By Emma-Victoria Farr and Toby Sterling
AMSTERDAM (Reuters) -The company that owns the WeTransfer file service is cancelling its initial public offering (IPO), Europe’s first prominent tech flotation of the year, it said on Thursday, citing volatile market conditions.
WeRock, best known for the WeTransfer file transfer service, had planned a Jan. 28 flotation on Amsterdam’s Euronext that would have valued the company at between 629 million and 716 million euros ($714 million-813 million).
It said in a statement that it had made the decision to cancel the listing “despite substantial investor interest”. It will continue “pursuing our strategy and continuing our growth trajectory”, Chief Executive Gordon Willoughby added.
Before cancelling its listing, which was to have included both a primary and secondary share offer, WeRock had slightly scaled back ambitions for the valuation of a part of it.
The IPO market closely reflects investors’ appetite for risk and they tend to become more reluctant to commit large chunks of cash to a single company if the broader economic environment is showing signs of strain.
Global stock markets have had a bumpy start to the year, with the EuroStoxx 600 technology index down 6% since the company announced its intention to float on Jan. 12.
2021 was “an extraordinary year for equity formation globally – dare I say one that is unlikely to be repeated any time soon”, said James Fleming, global co-head of equity capital markets at Citigroup Inc.
Following a bumper first half of listings in 2021, deal cancellations and postponements began to be seen towards year-end, with France’s Icade Sante and Switzerland’s Chronext pulling deals in October.
There was also a shift in investor mood in the United States, with Peleton rival iFIT dropping its IPO plans, while shares in fitness centre operator Life Time’s opened 8% below their offer price on its debut.
Irena Goldberg, a partner at Highland Europe, which holds a 55% stake in WeRock, said Highland remains committed to helping the company grow and does not rule out the possibility of a future listing.

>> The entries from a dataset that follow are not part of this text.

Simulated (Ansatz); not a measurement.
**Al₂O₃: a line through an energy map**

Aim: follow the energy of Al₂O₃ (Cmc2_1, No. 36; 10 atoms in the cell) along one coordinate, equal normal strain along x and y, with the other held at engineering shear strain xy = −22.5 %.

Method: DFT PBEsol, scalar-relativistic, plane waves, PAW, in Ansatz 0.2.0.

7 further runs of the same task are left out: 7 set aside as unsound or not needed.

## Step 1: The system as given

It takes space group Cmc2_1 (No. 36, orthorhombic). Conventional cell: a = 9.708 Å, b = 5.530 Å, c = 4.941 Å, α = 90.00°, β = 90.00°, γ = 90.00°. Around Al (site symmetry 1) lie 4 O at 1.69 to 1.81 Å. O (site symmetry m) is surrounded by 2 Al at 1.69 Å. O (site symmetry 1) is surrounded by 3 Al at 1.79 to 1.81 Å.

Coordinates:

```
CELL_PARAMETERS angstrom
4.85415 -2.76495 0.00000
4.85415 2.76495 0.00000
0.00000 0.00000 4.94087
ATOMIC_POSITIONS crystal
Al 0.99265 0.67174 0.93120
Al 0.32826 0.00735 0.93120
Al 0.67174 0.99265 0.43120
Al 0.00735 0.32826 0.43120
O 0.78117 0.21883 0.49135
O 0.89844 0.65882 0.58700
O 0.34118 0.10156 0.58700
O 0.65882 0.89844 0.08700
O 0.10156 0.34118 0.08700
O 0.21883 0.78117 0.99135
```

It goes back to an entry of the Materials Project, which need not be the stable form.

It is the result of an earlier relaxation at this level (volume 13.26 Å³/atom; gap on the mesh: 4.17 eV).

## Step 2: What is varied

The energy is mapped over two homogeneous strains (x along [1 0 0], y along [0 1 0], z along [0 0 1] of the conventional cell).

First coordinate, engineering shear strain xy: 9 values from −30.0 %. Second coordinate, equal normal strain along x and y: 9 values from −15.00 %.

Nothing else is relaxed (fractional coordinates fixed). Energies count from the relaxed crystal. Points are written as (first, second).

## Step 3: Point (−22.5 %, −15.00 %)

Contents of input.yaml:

“WeTransfer has demonstrated a strong track record of profitable growth,” she said in a messaged statement.
“The fact that market conditions mean the company will not list at this time in no way changes those intentions.”
WeRock reported adjusted earnings before interest, taxes, depreciation and amortization (EBITDA) of 21.3 million euros on revenue of 72 million euros for the first nine months of 2021, and is targeting annual revenue growth above 20% in the medium term.